I’ve been thinking a bit about how we could do faster filtering. We’re all pretty disappointed with the user experience of the hack I wrote up for Caitlin. Here are some of my not fully developed thoughts.
As suggested by Cotton, I think a good interface would be to have RDD’s contain an iterator that can advance to the next record with a matching key. Unfortunately, the Java Iterator
class isn’t well suited to this because it does not have an advance
method. Using a flip book iterator we could add:
def advance(
rv: RegionValue,
t: OrderingView[RegionValue],
orderingRelevantFields: Array[String]
): Unit
which advances the iterator to the next value which is equal to rv
under t
, if one exists. If no such value exists, the next call to isValid
will return false. This could be leveraged by joins.
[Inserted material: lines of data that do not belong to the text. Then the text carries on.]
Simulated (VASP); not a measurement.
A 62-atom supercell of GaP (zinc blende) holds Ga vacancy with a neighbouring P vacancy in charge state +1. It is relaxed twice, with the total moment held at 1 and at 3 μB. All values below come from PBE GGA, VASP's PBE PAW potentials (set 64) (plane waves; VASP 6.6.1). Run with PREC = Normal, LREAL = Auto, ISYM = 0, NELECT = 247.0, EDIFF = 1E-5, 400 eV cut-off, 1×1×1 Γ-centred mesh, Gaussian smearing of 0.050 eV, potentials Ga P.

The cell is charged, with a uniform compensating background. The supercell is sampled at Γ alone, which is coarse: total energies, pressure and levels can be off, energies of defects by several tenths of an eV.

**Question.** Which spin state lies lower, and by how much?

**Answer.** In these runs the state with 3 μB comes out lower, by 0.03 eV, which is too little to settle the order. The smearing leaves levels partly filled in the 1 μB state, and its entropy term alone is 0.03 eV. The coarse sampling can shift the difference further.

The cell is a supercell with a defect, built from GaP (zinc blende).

I see two options to do this efficiently when the ordering view only looks at a subset of the fields:
-
If the source can produce the subset of fields more efficiently than producing the full row, then we can clearly scan past irrelevant records without fully decoding them.
-
If the source has an index with a superset of the relevant fields, we can look up the location of the next matching record in the index and
seek
to that position.
Reading A Subset of Fields
We’d want to add a decoder that can read bytes of type T into a record of type U. Ideally, we would be able to retroactively add the unread fields when we realize the record matches. This would be easy with physical types because we can place the “key” fields first even if they are not first in the virtual type. Even without physical types, we could allocate space for the full record and populate the fields only when needed (i.e. the key fields first and the rest if the key matches), but this seems easier to get wrong.
But how does the source skip over an irrelevant record efficiently? I think we could write a method to skip the encoded bytes of a type more efficiently than we could read it because we don’t need to look at the bytes of a string or the bytes of an array of fixed-size things.
A Matrix Table Index
When a matrix table is written, it could optionally produce an index by tracking the offsets and keys of each record in a partition as the records are written. After writing all the records, the keys and the offsets are written in a separate file, sorted, one for each partition. This seems to work better if the dataset is already sorted by the key. If there’s enough records in a partition to make it worth it, we can create a b-tree for that partition. To produce a dataset-wide indexing data structure, we’d want the write to be a tree-reduce that built the b-tree’s internal nodes as it reduced. Assuming the data of the index is quite large, we’d want to write each internal node of the b-tree as a separate GS file. There’s a balance here of file size versus the amount of data we need to collect on a single machine. Having a b-tree distributed across a bunch of GS files seems complicated too.